I have spent the last couple of weeks in and out of PSODs testing different configurations and versions of ESXi and Offline Bundles on an HP Proliant DL180 G6. HP ESXi (September 2010) yielded PSOD. Striaght VMware build 260247 was stable until I installed Offline Bundle 1.0 or 1.1. All PSODs occured quite consistently about 2 minutes after boot. Finally found a December 2010 version of HP ESXi which seemed to be stable. Installed VMs and configured one of the servers with vCenter. Logged into vCenter, added host, the system added vCenter agents and after a few minutes I got the PSOD again. Now it is consistent again but about 10 minutes after boot.
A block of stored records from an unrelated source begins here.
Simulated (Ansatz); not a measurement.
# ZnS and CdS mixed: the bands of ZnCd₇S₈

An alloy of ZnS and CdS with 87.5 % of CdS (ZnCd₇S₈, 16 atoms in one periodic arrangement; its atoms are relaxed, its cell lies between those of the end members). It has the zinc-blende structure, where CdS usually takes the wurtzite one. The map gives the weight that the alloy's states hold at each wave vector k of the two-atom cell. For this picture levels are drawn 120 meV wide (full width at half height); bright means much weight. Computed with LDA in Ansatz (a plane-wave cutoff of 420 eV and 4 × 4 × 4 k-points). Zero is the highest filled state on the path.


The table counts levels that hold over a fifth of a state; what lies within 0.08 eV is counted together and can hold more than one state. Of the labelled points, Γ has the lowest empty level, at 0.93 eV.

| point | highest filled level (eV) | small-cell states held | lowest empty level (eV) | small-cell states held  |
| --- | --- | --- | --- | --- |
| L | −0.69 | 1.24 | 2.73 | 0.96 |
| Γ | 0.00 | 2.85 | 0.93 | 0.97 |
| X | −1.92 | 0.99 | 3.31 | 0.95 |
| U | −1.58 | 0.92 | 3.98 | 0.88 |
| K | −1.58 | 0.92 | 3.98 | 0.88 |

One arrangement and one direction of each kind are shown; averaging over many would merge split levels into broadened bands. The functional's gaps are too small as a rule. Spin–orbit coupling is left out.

Checked ESXi updates using Sphere CLI vihostupdate.pl and it seems that the "HP" version of ESXi is nothing more than Build 260247 with the Offline Bundle and HP NMI Sourcing Driver updates added. Both are version 1.0. Removed these two updates and server is once again stable. I need the monitoring though as this is going to be a remote server and I want to configure alerts for storage.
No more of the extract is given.